In September, Don Peck, writing in The Atlantic, provided an exceptionally thoughtful and detailed analysis of the fate of the middle class. What has contributed to its emergence as the economic and political foundation of American life? What has transpired to put its well-being at such great peril?

Why is the future of the middle class in question? The numbers tell the story.

  • The richest 1% of households earn as much per year as the bottom 60%.
  • The number of Americans living below the official poverty line, 46.2 million people, was the highest number in the 52 years the bureau has been publishing figures on it.
  • 1 out of every 7 Americans now rely on food stamps
  • 25 million children are homeless
  • Since 1993, more than half of the nation’s income growth has been captured by the top 1% of earners, and from 2002 to 2007, out of every three dollars of national income growth, the top 1% of earners captured two.

Today, a high school education only ensures that you’re more likely to be unemployed than the average American. A college degree is essential to climb out of statistics that are likely to condemn you to a life that ensures you will live a less affluent life than your parents.

Consider that:

  • The national unemployment rate is 12% for people with only a high-school diploma, as compared to the national average of 9%, but only 4.5% for college grads, and 2% for those with a professional degree.
  • In 1967, 97% of 30-to-50-year-old American men with only a high-school diploma were working; in 2010, just 76% were.

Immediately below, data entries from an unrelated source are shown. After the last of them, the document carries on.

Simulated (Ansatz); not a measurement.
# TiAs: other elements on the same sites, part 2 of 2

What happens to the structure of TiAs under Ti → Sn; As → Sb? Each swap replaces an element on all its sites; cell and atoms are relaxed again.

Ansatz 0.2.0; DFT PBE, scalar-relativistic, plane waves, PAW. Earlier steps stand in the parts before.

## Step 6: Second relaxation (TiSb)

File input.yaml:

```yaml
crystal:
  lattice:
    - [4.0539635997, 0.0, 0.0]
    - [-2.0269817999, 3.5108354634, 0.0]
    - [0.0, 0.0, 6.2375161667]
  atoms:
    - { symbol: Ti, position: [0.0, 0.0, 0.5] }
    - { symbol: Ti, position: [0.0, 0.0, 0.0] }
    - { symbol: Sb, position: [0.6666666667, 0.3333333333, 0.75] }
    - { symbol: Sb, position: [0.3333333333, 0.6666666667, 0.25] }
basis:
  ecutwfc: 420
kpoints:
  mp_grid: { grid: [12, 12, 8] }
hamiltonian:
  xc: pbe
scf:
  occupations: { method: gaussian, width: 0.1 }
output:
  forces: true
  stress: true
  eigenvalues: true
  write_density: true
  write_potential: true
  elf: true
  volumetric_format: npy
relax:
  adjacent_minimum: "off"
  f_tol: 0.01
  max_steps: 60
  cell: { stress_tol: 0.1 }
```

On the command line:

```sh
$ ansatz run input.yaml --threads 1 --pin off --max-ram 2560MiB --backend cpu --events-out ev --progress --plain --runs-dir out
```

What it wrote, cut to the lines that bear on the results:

Peck notes that a 2010 Pew study showed that the typical middle-class family had lost 23% of its wealth since the recession began, versus just 12% in the upper class.

Back in 2007, Alan Blinder, an economist and the former vice chairman of the Federal Reserve, predicted that somewhere between 22 and 29 percent of all jobs in the United States had the potential to be moved overseas within the next couple of decades. Those jobs were not low-paying service sector jobs, but primarily middle class jobs paying closer to $20 or more an hour.

Peck also called attention to a more recent 2010 study by the McKinsey Global Institute, which detailed “just how mighty America’s multinational companies are—and how essential they have become to the U.S. economy. Multinationals headquartered in the U.S. employed 19 percent of all private-sector workers in 2007, earned 25 percent of gross private-sector profits, and paid out 25 percent of all private-sector wages. They also accounted for nearly three-quarters of the nation’s private-sector R&D spending. Since 1990, they’ve been responsible for 31 percent of the growth in real GDP. Yet for all their outsize presence, multinationals have been puny as engines of job creation. Over the past 20 years, they have accounted for just 11 percent of private-sector job gains. And in the latter half of that period, the picture grew uglier: according to the economist Martin Sullivan, from 1999 through 2008, U.S. multinationals actually shrank their domestic workforce by about 1.9 million people, while increasing foreign employment by about 2.4 million.”

So how do we change the trajectory of these dangerous trends? Peck has a number of important suggestions.

  1. We need to better harness the pace of innovation, in part by putting a much higher national priority on investment—rather than consumption. That means, among other things, substantially raising and broadening both national and private investment in basic scientific progress and in later-stage R&D—through a combination of more federal investment in scientific research, perhaps bigger tax breaks for private R&D spending, and a much lower corporate tax rate (and a simpler corporate tax code) overall.
  2. Edmund Phelps and Leo Tilman, professors at Columbia University, have proposed the creation of a National Innovation Bank that would invest in, or lend to, innovative start-ups—bringing more money to bear than venture-capital funds could, and at a lower cost of capital, which would promote more investment and enable the funding of somewhat riskier ventures.
  3. As we strive toward faster innovation, we also need to keep the production of new, high-value goods within American borders for a longer period of time.
  4. Grants, loans, and tax credits to undergraduate and graduate students total roughly —an inflation-adjusted decline of about 75 percent since 1978. More funds need to be available.

The middle class can be saved – we need to innovate to do so.